Literals and Strings

Overview
strings and literals are essential part of any programming language. The following describes various facilities and classes available to handle strings and literals.

Details
The following describes new character types, string literal types and classes.

char16_t and char 32_t
char and wchar_t are widely supported data types for character representation. However on linux platforms wchar_t is 32 bits and 16 bits on Windows platform. 
char16_t  and char32_t  were introduced to provide uniformity among other things. The size of char16_t data type is fixed at 16 bits and the size of char32_t data type is fixed at 32 bits across all the platforms. 
The prefix for char16_t literals is u, and char32_t literals is U.
char_16_t is used encoding UTF-16 strings. Similarly, char_32_t is used for encoding UTF-32 strings.
char16_t and char32_t are not supported in IOStreams. However u16string and u32string classes are defined to support string operations.
u32string fn {U"khrisha"};
u16string ln {u"rao"};

mbrtoc16() and c16tombr() APIs are introduced to to convert narrow multibyte character to UTF-16 encoding and back. Similarly, mbrtoc32 and c32tombr APIs are introduced to to convert narrow multibyte character to UTF-32 encoding and back. The codecvt based facets also provides similar facility.
The   example 3  and its console output demonstrates conversion from narrow byte UTF-16/ UTF-32 and back using above APIs.

Unicode String Literals
string literals prefixed with u8 are encoded as UTF-8. The difference between a C string and u8 string is that way they are encoded which can vary based on platforms as discussed below.  
Consider the following code.
char a[] = "Khrisha Rao👸";
char b[] = u8"Khrisha Rao👸";

In Windows environment the strlen call on a[] and b[] returns 13 and 15. This is because based on the active code page(e.g., 1252), the compiler emits 0x3f,0x3f or ?? for character 👸 in the a[]. Whereas it emits 0xf0, 0x9f, 0x91,0xb8 for the same in b[] irrespective of active code page.

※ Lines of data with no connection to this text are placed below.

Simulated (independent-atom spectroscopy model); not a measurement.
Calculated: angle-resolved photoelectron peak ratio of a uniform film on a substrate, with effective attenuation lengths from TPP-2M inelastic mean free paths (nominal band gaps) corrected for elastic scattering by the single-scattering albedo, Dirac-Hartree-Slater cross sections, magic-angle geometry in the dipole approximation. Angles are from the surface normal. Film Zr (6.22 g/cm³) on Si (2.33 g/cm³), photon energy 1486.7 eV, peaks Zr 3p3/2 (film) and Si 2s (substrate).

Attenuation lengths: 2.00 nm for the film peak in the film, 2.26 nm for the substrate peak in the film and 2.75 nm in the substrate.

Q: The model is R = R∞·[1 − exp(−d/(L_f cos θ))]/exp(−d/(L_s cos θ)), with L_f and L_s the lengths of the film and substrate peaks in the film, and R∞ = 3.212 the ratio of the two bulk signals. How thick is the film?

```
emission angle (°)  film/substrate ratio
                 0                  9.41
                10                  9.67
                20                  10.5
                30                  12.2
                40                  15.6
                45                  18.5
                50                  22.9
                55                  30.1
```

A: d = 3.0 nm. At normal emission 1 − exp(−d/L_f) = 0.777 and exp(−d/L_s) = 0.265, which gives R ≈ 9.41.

In POSIX environment, the strlen call on a[] and b[] returns 15. the compiler emits 0xf0, 0x9f, 0x91,0xb8 for character 👸 in the a[]  and b[]. This enables writing portable applications where strings can be serialized and deserialized the same way across platforms.

Prefix for UTF-16 encoded strings is u. char_16_t is used for encoding UTF-16 strings. 
Similarly, prefix for UTF-32 encoded strings is U. char_32_t is used for encoding UTF-32 strings. 
Again encoding is consistent across all platforms.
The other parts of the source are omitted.